Dirichlet Processes for GSoC 2019

My name is Yelysei, I’m a Master student in Computational Science and Engineering at TU Munich.
I would really like to take Dirichlet Processes to the next level in PyMC this summer.

Some relevant background: In my Bachelor thesis I did an overview of Bayesian Methods in ML, where I also used some models (PPCA, BPCA) from PyMC. I have >1 year experience implementing custom models in TensorFlow, such as energy-based models and Discrete Variational Autoencoders. In particular, I learned about DPs and HDPs from this paper and was amazed by how cool they are. My github.

I’ve already setup dev environment and merged a little PR. I carefully read the dev guide and more or less got the feel of the core infrastructure, and of course, saw the DP notebook.

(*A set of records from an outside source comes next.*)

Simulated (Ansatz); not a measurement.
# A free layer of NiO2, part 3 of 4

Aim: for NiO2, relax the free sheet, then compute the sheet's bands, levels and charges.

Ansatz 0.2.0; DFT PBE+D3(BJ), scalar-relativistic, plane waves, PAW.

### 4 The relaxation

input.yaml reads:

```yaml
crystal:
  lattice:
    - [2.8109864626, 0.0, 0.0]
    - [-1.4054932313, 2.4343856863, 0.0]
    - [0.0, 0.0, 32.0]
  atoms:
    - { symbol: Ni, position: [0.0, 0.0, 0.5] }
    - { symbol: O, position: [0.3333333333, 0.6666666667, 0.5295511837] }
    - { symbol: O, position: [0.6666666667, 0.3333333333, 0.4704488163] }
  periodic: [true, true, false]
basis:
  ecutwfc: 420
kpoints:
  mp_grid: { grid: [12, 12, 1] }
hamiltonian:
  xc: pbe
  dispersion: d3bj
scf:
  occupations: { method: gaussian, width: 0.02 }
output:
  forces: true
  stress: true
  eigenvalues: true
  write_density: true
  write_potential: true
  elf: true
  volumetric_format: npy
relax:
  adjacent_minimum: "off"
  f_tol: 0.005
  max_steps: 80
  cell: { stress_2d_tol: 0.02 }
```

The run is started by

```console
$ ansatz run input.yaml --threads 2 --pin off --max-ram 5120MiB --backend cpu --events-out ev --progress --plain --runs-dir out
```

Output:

Some thoughts about what can be done:

  1. perhaps the first thing is to encapsulate stick-breaking process, something like DirichletProcess from edward, which can also be useful for the upcoming pymc4
  2. then develop other sampling algorithms, that can have a dynamically growing number of mixture components, as mentioned in the DP notebook (Gibbs sampling, Stochastic Memoization)
  3. add Hierarchical DPs, as also mentioned in issue #1748
  4. implement online/mini-batch HDP, that can be useful for large corpora of data (LDA notebook might be relevant)
  5. add (specialized) variational inference for DP mixtures

What do you think? How is best to proceed? Any comments are appreciated.

1 Like

Hi @yell

Thanks for contacting us. I will recommend that you follow this guide. Specially the part of submitting a PR as this is hard requisite from Google. Overall the topics you are proposing seems right, as they will make DP in PyMC3 easier to use and also much more efficient. @AustinRochford, @ferrine what do you think?

BTW, @yell, you may want to check this and this to help you writea proposal. Notice that we could help during the process, you do not have to write it all by yourself.

1 Like

I’d be extremely grateful to receive feedback on my proposal draft

Many thanks for your time and consideration.